I know this because I own a convertible - a fairly old, slow, rattly one. It’s from a time when even the most mundane cars had convertible options. Remember the Holden Cascada or Ford Focus cabriolets? Less of a ‘blue vs red’ rivalry than the Bathurst 1000, for sure.
The Europeans in particular loved them, Peugeot’s hatchbacks, the VW Eos, Saab, Audi, BMW. All their entry-grade cars had drop-top options at one stage or another.
Now, if you want to buy a drop-top for less than six-figures in Australia, the options are extremely slim. A Mazda MX-5 was probably been the first thing that came to mind, and the Mini Cooper is still available with a soft roof, but north of that there’s the somewhat costly Ford Mustang.
If you’re keen to be seen, the electric MG Cyberster is $99,900 before on-roads, but if you’re a keen driver it would be low down on my personal list of recommendations.
Everything else starts getting out of reach for most people, if you don’t already consider more than $90,000 for a drop-top Mustang out of reach.
Without getting too complex, there are a few factors contributing to the drop-off in drop-tops and most can be categorised as coming down to money, safety or taste.
The first is self-explanatory. Convertibles have more moving parts and are built (and bought) in smaller volumes. Add a few thousand to the cost of building a car because it has more moving parts and requires some extra manufacturing steps, then suddenly the customer is paying an even larger margin and a $40,000 small sedan becomes a $50,000 cabriolet.

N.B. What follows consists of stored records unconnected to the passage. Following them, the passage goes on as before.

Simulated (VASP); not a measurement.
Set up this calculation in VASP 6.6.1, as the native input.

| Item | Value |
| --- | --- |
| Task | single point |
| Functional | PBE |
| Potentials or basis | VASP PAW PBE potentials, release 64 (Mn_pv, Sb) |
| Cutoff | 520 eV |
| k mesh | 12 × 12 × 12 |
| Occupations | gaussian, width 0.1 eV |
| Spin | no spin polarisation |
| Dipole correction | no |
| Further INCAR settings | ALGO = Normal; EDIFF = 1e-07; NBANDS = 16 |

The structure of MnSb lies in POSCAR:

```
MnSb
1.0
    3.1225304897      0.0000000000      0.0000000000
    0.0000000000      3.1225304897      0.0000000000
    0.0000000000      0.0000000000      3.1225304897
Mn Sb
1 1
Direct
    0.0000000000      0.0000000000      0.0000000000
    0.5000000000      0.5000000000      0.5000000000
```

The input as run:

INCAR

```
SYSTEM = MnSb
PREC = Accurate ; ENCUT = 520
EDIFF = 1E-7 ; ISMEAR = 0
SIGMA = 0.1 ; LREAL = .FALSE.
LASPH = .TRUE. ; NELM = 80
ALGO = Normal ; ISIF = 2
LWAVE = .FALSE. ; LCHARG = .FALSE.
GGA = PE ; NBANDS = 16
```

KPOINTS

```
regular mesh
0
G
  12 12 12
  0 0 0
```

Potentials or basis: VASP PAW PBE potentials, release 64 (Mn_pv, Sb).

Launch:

Even today, a Mustang GT Convertible is almost $6000 more than the equivalent hard-top. The gap is a little more in Mini Land (where the starting prices are lower and so the per cent increase becomes higher).
If you’re a company looking to cut costs, culling the cost of developing a convertible alongside a sedan or hatch seems as unfortunately effective as nixing the development of your manual gearbox when everyone starts buying automatics.
But then there are the factors that come down to preference or perception - one being that convertibles seem less safe than other cars. And the fact is that in many ways they are. The most obvious concern is if your car somehow goes wheels-up, there’s a lot less between you and the ground.
The rest of the car will be less rigid because of the lack of ‘finished’ structure, the same way a matchbox is harder to twist when it’s in the cardboard sleeve.
But convertibles must still pass all the same design rules (ADRs here in Australia) to be sold. Perhaps companies decided the costs (again) of meeting those were simply not worth having a convertible in the line-up.
Because of their lower sales volume, convertibles also weren’t often chosen for crash testing. At the start of the decade, a study by the Insurance Institute for Highway Safety (IIHS) in the US found that while there was ‘no added risk’ to driving a convertible, decisions made by drivers such as not wearing a seatbelt or driving under the influence of alcohol made convertibles far more dangerous than other cars.
“Convertible drivers were slightly more likely to be wearing seat belts and slightly less likely to be speeding, though they were a bit more likely to be impaired by alcohol.”
That last part sparked a thought, is a convertible something you’re more likely to drive if you’re seeking a ‘good time’?
Does driving a convertible make it seem like you’re not as serious? More likely to make a frivolous decision?
Is it simply tacky to be a ‘convertible person’?
As well as the economics of convertibles being harder to justify in the boardroom of a car brand, there’s one more thing that’s probably doing it.
New-car buying habits have changed a fair bit since the turn of the century. We’re seeing SUVs and utes at the top of the charts rather than the once-ubiquitous sedans and hatchbacks.
No one has tried, at least not commercially or socially successfully, to create a convertible version of an SUV or a ute.
The exception, apparently, was the popular but short-lived VW T-Roc convertible, but I'm of the opinion that everyone in Europe who bought one suffered some kind of shared psychosis.
And remember the Range Rover Evoque Convertible? Given how drawn to SUVs people have become, maybe it’s for the best that our most popular new cars are no longer coming in soft-top form. A look at the Evoque Convertible will convince you.
The Mini remains the only car within the reach of most new-car-buying mortals that offers a convertible version or a hard-top, while the MX-5 is holding down the fort in pure drop-top sports car land. At least as long as they stick around, there’s hope for those who aren’t so fond of tanning beds.